In an in-depth article by Infrastructure Investor’s Tharshini Ashokan on the prospects for renewable energy in Asia, Wymen Chan, SUSI Partners’ Head Asia, was able to share his perspective on the topic highlighting the importance of serving emerging Southeast Asian markets.
In the following, Chan’s quotes from the article are presented with minimal context added. The full article is available to Infrastructure Investor subscribers here.
Pointing to the increasing energy demand in Southeast Asia and the fact that renewable energy projects are generally easier to build than traditional energy generation assets, Chan says: “The Southeast Asia region is compelling because of its additionality. There’s the need for power so the plants that we are financing or building essentially don’t replace existing plants. There is an opportunity now for Southeast Asia, which is relatively less developed than markets like China, to make this leap towards renewables as the main conventional form of power. There’s a chance to leapfrog, essentially, because it doesn’t have the burden of existing infrastructure.”
On the role that renewable energy certificates (RECs) have to play in the region, he comments: “At this point in time, we don’t consider RECs in our investment process per se. We are certainly aware of it and would like to see it succeed in the market. The critical issues facing RECs right now are the certification bodies. There’s no standardisation. There are big steps towards it at the moment, however. Singapore [regulators] recently issued a certification standard for Singapore and a lot of different countries in the region are looking at improving the robustness of the certificates as well. These things need to be sorted before you actually have an active market for RECs. For us, we view them purely as a bonus or additional revenue, if it becomes viable. But we are all for the concept of a REC.”
Chan then elaborates on the risks involved in investing in less developed Asian economies: “The good news is renewable energy is quickly becoming mainstream and governments in emerging markets like Cambodia, Indonesia, and Laos understand that there’s this push towards renewables. There are certainly risks. Development risk is one, as all these assets are new. And regulatory risk, given that not all stakeholders are familiar with renewables. The third risk is financing risk, as local financing banks are also new to renewables as a whole.”

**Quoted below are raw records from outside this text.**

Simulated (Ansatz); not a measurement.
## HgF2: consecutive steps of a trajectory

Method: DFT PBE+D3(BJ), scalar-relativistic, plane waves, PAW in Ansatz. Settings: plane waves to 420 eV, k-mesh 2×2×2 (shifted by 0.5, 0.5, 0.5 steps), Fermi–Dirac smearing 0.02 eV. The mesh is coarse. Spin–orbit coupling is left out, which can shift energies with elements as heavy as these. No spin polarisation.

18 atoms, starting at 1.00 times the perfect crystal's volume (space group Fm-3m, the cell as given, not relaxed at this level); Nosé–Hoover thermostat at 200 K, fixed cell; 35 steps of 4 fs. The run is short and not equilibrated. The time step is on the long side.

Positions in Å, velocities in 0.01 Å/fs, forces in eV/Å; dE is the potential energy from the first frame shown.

Finally, Chan points out that these risks may result in larger funds and institutional investors overlooking promising opportunities in emerging markets and emphasises the importance of Southeast Asia in meeting global climate goals: “In our push for climate change mitigation, it’s important to be inclusive of the emerging Asian economies. I would welcome more competition here because it only improves the sector and improves our chances. Climate change mitigation has to be global. We cannot leave out any particular region or country in order to achieve our climate targets. That’s why we focus on emerging economies in Asia.”